Greta Gerwig talks Sacramento, Saoirse Ronan, and directing "Lady Bird"

Greta Gerwig talks Sacramento, Saoirse Ronan, and directing her first feature, “Lady Bird”

Greta Gerwig’s “Lady Bird” is heralded as one of the best films of the past year—for no arbitrary reason. The film is a searingly joyous and heart-rending portrait of a young woman’s coming-of-age. It has earned a handful Oscar nominations, including Best Director with Gerwig herself, and Best Actress and Best Supporting Actress with leads Saoirse Ronan and Laurie Metcalf, respectively. “Lady Bird” is having a nationwide release starting tomorrow, February 28th, 2018.

We’ve gotten our hands on the production notes for Gerwig’s debut film, which details her filmmaking process. Read the abridged transcript below.

WAS THIS FILM INSPIRED BY YOUR OWN LIFE?

I grew up in Sacramento and I love Sacramento, so the initial impulse to make the film was a desire to write a love letter to a place that only came into focus after I left. It is difficult to register the depths of your love when you are sixteen and quite sure that “life” is happening somewhere else.

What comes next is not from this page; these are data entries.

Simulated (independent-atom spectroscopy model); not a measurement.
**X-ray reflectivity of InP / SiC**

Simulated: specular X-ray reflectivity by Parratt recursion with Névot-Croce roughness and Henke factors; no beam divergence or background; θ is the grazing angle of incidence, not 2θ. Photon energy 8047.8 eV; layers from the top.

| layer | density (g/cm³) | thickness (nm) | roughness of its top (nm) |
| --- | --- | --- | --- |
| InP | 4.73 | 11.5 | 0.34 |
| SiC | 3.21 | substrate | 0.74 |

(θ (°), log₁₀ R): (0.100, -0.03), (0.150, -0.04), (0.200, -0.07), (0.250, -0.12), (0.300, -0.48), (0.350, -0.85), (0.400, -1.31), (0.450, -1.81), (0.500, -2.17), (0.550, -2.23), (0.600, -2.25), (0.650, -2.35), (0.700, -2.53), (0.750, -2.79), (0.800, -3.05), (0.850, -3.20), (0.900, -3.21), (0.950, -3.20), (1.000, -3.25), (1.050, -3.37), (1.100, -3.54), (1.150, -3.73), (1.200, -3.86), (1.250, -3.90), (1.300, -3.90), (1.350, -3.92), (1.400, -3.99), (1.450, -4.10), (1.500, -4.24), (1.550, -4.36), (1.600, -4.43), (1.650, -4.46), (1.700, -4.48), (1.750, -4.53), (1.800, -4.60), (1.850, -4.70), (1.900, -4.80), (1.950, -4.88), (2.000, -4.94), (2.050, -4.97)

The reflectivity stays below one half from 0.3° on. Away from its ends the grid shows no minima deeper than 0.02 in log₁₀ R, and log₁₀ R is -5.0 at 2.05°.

None of the events in the film literally happened, but there is a core of truth that is connected to a feeling of home and childhood and departure.

CERTAINLY, THE SETTING, SACRAMENTO, HAS SPECIAL RESONANCE FOR YOU. WHAT MAKES SACRAMENTO A SPECIAL PLACE?

Joan Didion is from Sacramento and when I discovered her writing as a young teenager, it was spiritually seismic. It was as shattering as if I’d grown up in Dublin and then suddenly read James Joyce. She was my personal poet laureate. It was the first time I experienced an artist’s eye looking at my home. I had always thought art and writing had to be about things that were “important,” and I was certain that my life was not at all important. But her writing, so beautiful and clear and specific, was about my world. All the women she wrote about, I knew exactly who they were. The way they organized their closets, the things that they valued, the agrarian middle-class worldview that shaped this corner of the country.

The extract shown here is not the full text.